Jul 11, 2025

字节搞定万卡集群，我们可以期待国产模型了

ByteDance has released a paper detailing the construction of a single cluster with over 10,000 GPUs (12,288), achieving a computing utilization rate (MFU) of over 55%.

Architecturally, the network is still based on the Clos "Fat-Tree" structure. One key improvement is the separation of uplink and downlink paths on the top-level switches, which effectively reduces collision rates.

Network Structure Improvement

This is likely the best paper from a domestic Chinese company I have read in a long time:

It is highly objective, detailed, practical, honest, and confident.

I recommend that anyone interested in AI training clusters read it carefully.

Since this is a short review, I will skip over technical deployment details. I also won't cover the ratio of GPUs to optical modules; for domestic companies restricted by chip availability, the network simply needs to match the hardware. High Model Flops Utilization (MFU) doesn't necessarily mean high total computing power. While this cluster is among the highest in scale, its performance isn't at the absolute top tier due to hardware constraints.

The real focus lies in the problems encountered when a cluster exceeds 10,000 cards and ByteDance's solutions. If this paper is accurate (which is highly likely), we should have sufficient confidence in the upcoming significant leap in the capabilities of domestic models.
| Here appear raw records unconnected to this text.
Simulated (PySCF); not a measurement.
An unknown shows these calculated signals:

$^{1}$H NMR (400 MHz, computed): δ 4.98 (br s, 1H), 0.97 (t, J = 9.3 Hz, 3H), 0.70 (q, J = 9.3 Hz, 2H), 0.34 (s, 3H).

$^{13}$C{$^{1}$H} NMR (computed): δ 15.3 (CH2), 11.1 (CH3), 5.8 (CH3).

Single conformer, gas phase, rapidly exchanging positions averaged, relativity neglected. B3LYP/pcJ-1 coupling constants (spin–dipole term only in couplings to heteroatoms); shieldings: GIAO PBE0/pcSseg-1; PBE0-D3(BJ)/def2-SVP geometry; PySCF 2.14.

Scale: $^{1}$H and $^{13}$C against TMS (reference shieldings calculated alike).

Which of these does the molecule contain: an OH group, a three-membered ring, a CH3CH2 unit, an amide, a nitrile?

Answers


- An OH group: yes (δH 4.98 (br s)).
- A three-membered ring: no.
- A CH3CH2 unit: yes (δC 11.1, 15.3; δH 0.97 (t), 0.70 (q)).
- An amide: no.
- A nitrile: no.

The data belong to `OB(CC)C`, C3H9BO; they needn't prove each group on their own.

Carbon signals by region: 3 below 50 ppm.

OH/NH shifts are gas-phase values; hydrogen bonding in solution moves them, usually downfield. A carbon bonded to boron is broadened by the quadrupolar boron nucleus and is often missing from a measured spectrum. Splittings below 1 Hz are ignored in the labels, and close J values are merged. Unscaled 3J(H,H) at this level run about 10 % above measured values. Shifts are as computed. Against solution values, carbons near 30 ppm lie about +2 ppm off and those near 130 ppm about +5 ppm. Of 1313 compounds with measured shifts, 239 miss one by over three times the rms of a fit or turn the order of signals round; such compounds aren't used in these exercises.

Drastically Optimized Initialization Time: Without optimization, the initialization time for a 2,048-GPU cluster was 1,047 seconds. After various optimizations, this dropped to under 5 seconds. For a 10,000-GPU cluster, initialization time was reduced to under 30 seconds.
Rapid Recovery After Errors: The paper refers to this as "Fault Tolerance," though I find that term slightly inaccurate. As the paper states, software and hardware failures are inevitable and frequent in a 10,000-card cluster, causing training to stop and restart. The first layer of defense is Checkpointing—frequently saving the training progress so that after a crash, the system can quickly reload the last save and resume. The paper introduces file system optimizations to speed up these frequent read/write operations. The aforementioned reduction in initialization time is crucial here, as restarts are common. The third layer is a comprehensive system monitoring and automatic detection mechanism, which can automatically detect, locate, and recover from over 90% of faults.
Hardware Specs: As of September 2023, ByteDance had established a cluster of over 10,000 Ampere architecture GPUs (A100 and A800) and is currently building clusters based on the Hopper architecture (H100 and H800).
"Lessons Learned the Hard Way": Issues like the "personality" of specific GPUs (some cards are just slower or quirkier than others), network flickers, and unnecessary wait times are discussed. You cannot gain insights into these problems without consistently managing clusters of hundreds or thousands of nodes. Therefore, large-scale model training is essentially an engineering problem.
Conclusion: Clearly, ByteDance spent nearly a year "solving" the infrastructure. This is perhaps the most critical step in the model development lifecycle.